VITROMAR PIECE DYE WORKS, A CORPORATION, PLAINTIFF-APPELLANT,

v.

LAWRENCE OF LONDON, LTD., A CORPORATION, DEFENDANT-APPELLEE.



Appeal from Circuit Court of Cook County, Law Division; the Hon. GLENN T. JOHNSON, Judge, presiding. Affirmed.

TRAPP, P.J.

Rehearing denied February 19, 1970.

Upon trial before the court on a complaint and counterclaim concerning a contract for processing material, the court entered judgments for the defendant as to the complaint and for the plaintiff-counterdefendant upon defendant's counterclaim. Plaintiff appeals.

The record brought to this court contains only the pleadings, the judgment of the trial court and the recorded comments of the trial court on entering judgment.

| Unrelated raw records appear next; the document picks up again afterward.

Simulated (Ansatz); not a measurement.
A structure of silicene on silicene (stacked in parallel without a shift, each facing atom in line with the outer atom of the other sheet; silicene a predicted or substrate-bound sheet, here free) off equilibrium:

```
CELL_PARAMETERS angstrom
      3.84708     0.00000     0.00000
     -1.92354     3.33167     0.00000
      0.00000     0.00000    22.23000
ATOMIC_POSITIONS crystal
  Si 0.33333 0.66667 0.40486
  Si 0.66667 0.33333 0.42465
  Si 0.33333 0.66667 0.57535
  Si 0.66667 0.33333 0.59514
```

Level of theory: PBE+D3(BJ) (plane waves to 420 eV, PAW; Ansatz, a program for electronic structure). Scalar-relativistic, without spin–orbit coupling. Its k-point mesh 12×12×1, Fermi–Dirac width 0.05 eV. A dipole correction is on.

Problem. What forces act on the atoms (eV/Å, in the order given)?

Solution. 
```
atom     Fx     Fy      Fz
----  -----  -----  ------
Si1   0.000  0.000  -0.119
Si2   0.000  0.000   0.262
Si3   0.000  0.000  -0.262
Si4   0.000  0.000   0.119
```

The complaint alleged that by written contract, plaintiff agreed to waterproof 13,789 3/4 yards of material furnished by defendant to plaintiff for a price of 32 cents per yard, or a total price of $4,630.70, that the goods were processed by plaintiff, returned to defendant and retained by defendant, and that payment had not been received. The answer admitted the foregoing, but alleged that by written contract plaintiff had agreed to waterproof silk cloth in accordance with sample furnished by plaintiff to defendant, that plaintiff failed to waterproof in the manner it agreed to, that plaintiff caused the silk cloth to become tacky and as a result defendant sustained damage. The reply denied the affirmative matter alleged in the answer. Defendant, by a second amended counterclaim, sought damages for additional processing costs incurred in an attempt to eliminate tackiness, additional labor costs on account of working with tacky material, losses attributable to unusable material, losses attributable to sale of coats at less than normal prices, and inability to sell some coats at all, which damages were alleged to be $15,252.20.

The trial court's comments at the time of entry of the judgments were:

"The court finds that the work was not done in accordance with the sample and in a good and workmanlike manner.

"The court further finds that the goods were returned to the defendant and most of it sold to regular customers and some of it for the regular price. The defendant never paid plaintiff for the work done because of the quality of the work. The counterplaintiff has failed to meet the burden of proof as to damages on the counterclaim."

Both parties apparently agree that the matter is to be determined by the law of New York. The plaintiff asserts that the transaction is governed by Uniform Commercial Code, and cites sections 2-606, 2-709(1) (a) and 2-607(4).

Section 2-606(1) (a) provides:

"(1) Acceptance occurs when the buyer (a) after a reasonable opportunity to inspect the goods signifies to the seller that the goods are conforming or that he will take or retain them in spite of their non-conformity;"

Section 2-607 provides, (in part):

"(1) The buyer must pay at the contract rate for any goods accepted.

"(2) Acceptance of goods by the buyer precludes rejection of the goods accepted and if made with knowledge of a non-conformity cannot be revoked because of it unless the acceptance was on the reasonable assumption that the non-conformity would be seasonably cured but acceptance does not of ...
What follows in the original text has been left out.